The story of a near-disaster aboard a ship bound for St Helena has been retold in a 40th anniversary radio programme – by the presenter who covered it at the time.
Tony Leo revisited interviews he recorded with survivors of the 1973 fire aboard the Good Hope Castle, as well as talking to people who remembered their involvement. His colleague Ralph Peters spent hours searching out archive recordings.
The 40-minute programme was broadcast at lunchtime on 29 June 2013 – four decades to the day after the fire broke out, just as passengers had been sitting down to dinner.
Discussions will now taking place about how to make the programme available for download.
Eighty four passengers and crew took to the ship’s lifeboats as the fire on the Union Castle ship spread out of control. Noxious fumes meant the radio officer could not send a distress message, so the vessel’s position was unknown to other shipping.
But the ship’s failure to arrive in James Bay had already caused consternation in Jamestown, where Rodney Buckley played a small part in events.
“I was senior shipping clerk at the time,” he said, “but don’t remember too much except communicating with the London office and Ascension that vessel way overdue and no contact. Good Hope and the Southampton Castle were never late.”
The people in the drifting lifeboats were lucky: they were spotted from another ship and taken back to Ascension Island.
The fire broke out soon after the Good Hope Castle left Ascension on its run down the Atlantic from the UK to the Cape, on 29 June 2013. The fire eventually burned out and the ship was towed to Europe for repairs.
A number of St Helenians were on board the vessel when it caught fire – many of them expecting to sleep on deck.
Tony Leo covered the story for the five-year-old Radio St Helena when they finally reached home – and his interviews have survived, thanks to the archive that was carefully maintained over the station’s 45-year life.
It ceased broadcasting on Christmas Day 2012, and the archive – mostly old reel-to-reel tapes – was transferred to the museum in Jamestown.

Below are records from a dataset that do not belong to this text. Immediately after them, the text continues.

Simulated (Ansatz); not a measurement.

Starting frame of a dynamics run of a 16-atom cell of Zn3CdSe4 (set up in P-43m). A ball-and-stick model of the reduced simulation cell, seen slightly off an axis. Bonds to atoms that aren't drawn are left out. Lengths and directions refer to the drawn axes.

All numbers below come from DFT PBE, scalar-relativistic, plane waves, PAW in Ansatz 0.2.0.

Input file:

The special programme was suggested after St Helena Online ran a feature on the fire, prompted by the return to the island of Jonathan Mercer, one of the junior officers who spent anxious hours in the lifeboats.
He came back as Master of the cruise ship Amsterdam in April 2013.
Tony Leo is also planning to stage a fund-raising marathon broadcast, starting at 7am island time on Saturday 6 July 2013, staying on air as long as he can.